Last year, it was rumored that Samsung would go back to making Apple's next A9 chip on its 14nm FinFET process. This was after TSMC had already won all the A8 and A8X orders and Apple stopped making its chips at Samsung. Later it was rumored that Samsung lost most of the A9 orders, and that TSMC would go back to making at least 70 percent of Apple's new chips.
A new report from Bloomberg said that Apple will use Samsung's foundry to build all of its A9 chips, even after TSMC already budgeted $12 billion to invest in its new 16nm FinFET process technology. The A9 chips will be built at Samsung's Giheung plant in South Korea.
Apple spent $25.8 billion buying its chips last year, which represents 7.6 percent of the industry's total chip purchases, according to Gartner, a market research company. Because Apple ended its chip manufacturing contract with Samsung last year, Samsung saw a loss of almost $1 billion. The new orders from Apple could give Samsung a $1 billion gain this year.
Any additional orders will be handled by its partner Global Foundries, which has licensed the same 14nm process technology from Samsung. The partnership will give Samsung access to Global Foundries' factories in Texas, New York state and South Korea.
“If Globalfoundries quickly adopts Samsung's most advanced technology and increases yield, it could also win orders from Qualcomm."

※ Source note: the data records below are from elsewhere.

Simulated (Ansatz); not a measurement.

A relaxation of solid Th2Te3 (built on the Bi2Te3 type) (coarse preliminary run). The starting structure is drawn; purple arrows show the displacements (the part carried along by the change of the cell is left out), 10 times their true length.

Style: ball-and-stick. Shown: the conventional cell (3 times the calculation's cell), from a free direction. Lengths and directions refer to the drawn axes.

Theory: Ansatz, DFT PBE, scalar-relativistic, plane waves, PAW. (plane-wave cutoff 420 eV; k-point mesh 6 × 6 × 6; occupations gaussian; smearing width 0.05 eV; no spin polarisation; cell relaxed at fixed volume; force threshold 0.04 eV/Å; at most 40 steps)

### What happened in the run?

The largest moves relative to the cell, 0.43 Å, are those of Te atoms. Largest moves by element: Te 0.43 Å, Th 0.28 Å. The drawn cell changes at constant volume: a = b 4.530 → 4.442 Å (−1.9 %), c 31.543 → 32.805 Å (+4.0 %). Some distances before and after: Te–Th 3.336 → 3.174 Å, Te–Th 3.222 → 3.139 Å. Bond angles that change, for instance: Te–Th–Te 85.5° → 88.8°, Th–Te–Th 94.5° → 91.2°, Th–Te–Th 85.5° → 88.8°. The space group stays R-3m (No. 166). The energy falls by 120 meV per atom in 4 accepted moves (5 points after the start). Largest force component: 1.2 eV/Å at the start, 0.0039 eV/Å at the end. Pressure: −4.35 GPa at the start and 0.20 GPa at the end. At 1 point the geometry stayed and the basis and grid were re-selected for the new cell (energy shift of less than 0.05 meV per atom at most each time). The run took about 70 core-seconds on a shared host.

Qualcomm has also been rumored to use Samsung's 14nm FinFET process for its Snapdragon 820 flagship chip, as well as for other lower-end chips going forward. Samsung recently tried to distance itself from Qualcomm by refusing to use the Snapdragon 810 chips in the Galaxy S6. However, it's likely that Samsung will continue to build Qualcomm's chips in its factories, as that will increase the company's revenues.
It's less costly to build the same chip with one process technology, which is why companies such as Apple and Qualcomm would prefer to build a single generation of chips at the same foundry. Business politics and more aggressive negotiations can sometimes interfere with that, but the way for a company such as Apple to limit those issues is to build one generation of chips at one foundry, and every other generation at another.
This way, both foundries would continue to compete for the same customer, and at the same time Apple wouldn't have to abruptly end its business with either one of them. Apple tends to sell its previous-generation iPhones and iPads for a couple more years after a new generation comes out, which means the foundry building its chips would still continue to receive income from Apple (albeit significantly less for those chip generations).
Apple also tends to release its new iPhones and iPads in the fall, and that's when we should first see its new 14nm FinFET A9 chips. The A8 chip used the second generation Cyclone core, so the A9 may use a redesigned core based on the same ARMv8 instruction set. That means the A9 could benefit not just from the new, more energy-efficient FinFET process, but also from improvements in the CPU's own microarchitecture.